This article focuses on the issues that arise with claiming the tax break on assets acquired from 1 July 2009 to 31 December 2009 under a finance arrangement with particular emphasis on cars.
Businesses have until 31 December 2009 to enter into a contract (referred to as the “investment commitment time”) to purchase a “new” asset in order to claim a deduction for the tax break and the asset must be installed by 31 December 2010.
A small business (that is, where the turnover is less than $2 million) is entitled to claim a 50 per cent tax deduction for new assets costing $1,000 or more, and larger businesses can claim a 10 per cent deduction for assets costing $10,000 or more. Turnover needs to be aggregated and includes the turnover of connected and associated entities of the taxpayer.

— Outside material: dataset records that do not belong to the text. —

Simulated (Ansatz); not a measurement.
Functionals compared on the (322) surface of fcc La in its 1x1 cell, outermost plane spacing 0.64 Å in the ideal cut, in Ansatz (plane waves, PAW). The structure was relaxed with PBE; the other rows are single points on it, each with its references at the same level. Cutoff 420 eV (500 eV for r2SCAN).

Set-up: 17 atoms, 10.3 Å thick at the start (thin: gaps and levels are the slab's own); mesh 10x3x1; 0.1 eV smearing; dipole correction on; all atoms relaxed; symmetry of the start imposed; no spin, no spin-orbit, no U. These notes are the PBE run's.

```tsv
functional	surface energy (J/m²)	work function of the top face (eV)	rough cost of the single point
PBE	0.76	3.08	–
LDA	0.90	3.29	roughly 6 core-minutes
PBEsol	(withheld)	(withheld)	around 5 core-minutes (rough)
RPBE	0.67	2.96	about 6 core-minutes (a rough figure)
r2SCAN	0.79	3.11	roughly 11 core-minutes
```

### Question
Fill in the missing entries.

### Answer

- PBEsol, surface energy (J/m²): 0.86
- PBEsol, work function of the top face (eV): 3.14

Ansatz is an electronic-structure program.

Note that the entity must be conducting a business and the asset must be acquired “principally” for use in the business in order to claim the tax break. This means that taxpayers who own rental properties and other passive investments are unlikely to qualify.
The method of financing the asset is important in relation to the contract date or “investment commitment time”, particularly as the 31 December 2009 cut-off date is approaching.
To claim the tax break, the business taxpayer must be the “holder” of the asset, which in most cases is the legal owner of the asset. This means that the asset will either need to be purchased outright, or financed under a loan, hire purchase agreement or chattel mortgage. Under a finance lease, the finance company is the “holder” of the asset unless the asset purchased is a luxury car (that is, costing more than $57,180 GST exclusive) where the taxpayer is deemed to be the holder of the asset.
On this basis, leasing of assets should be avoided as the taxpayer is not entitled to claim the tax break, unless a luxury car is acquired, in which case the finance method adopted is not relevant. The maximum deduction that a small business can claim for a car is limited to $28,590 ($57,180 x 50 per cent).
Where an asset is financed under a hire purchase agreement, the investment commitment time is the date of signing the finance agreement and not the date of signing the purchase contract. Therefore business taxpayers need to ensure that any assets (particularly cars) are ordered well in advance of 31 December 2009 so that the hire purchase agreement can be signed by this date.
Under a chattel mortgage, the taxpayer borrows all or part of the purchase price and the financier usually takes a charge solely over the asset. In this situation, the relevant contract or investment commitment time is the date when the taxpayer places an order for the asset with the supplier. Accordingly, this form of financing should be used where an order is placed by 31 December 2009, but delivery of the asset will likely occur after this date.
Novated leasing is a popular method for salary packaging the provision of cars to employees as the employee is liable for the full cost of the car in the event of cessation of employment. However for both luxury and non-luxury cars, the holder of the asset is not the employer. This means that the tax break is lost.
For the employer to be entitled to claim the tax break, the car would need to be financed directly by the employer under a loan, hire purchase agreement, or a chattel mortgage.
Where the employee is an owner of the business, this arrangement would be acceptable, but for external employees, the commercial risk to the employer makes it less attractive.
Subject to the above conditions, where an employer provides cars to family members as a fringe benefit, the car is taken to be used 100 per cent for business purposes (as a cost of remuneration) even though the person may solely or mostly use the car for private purposes. This provides small businesses with an opportunity to purchase multiple “new cars” and claim the 50 per cent tax break on each car resulting in substantial tax savings.
Important information:This content has been prepared without taking account of the objectives, financial situation or needs of any particular individual. It does not constitute formal advice. For this reason, any individual should, before acting, consider the appropriateness of the information, having regard to the individual’s objectives, financial situation and needs and, if necessary, seek appropriate professional advice.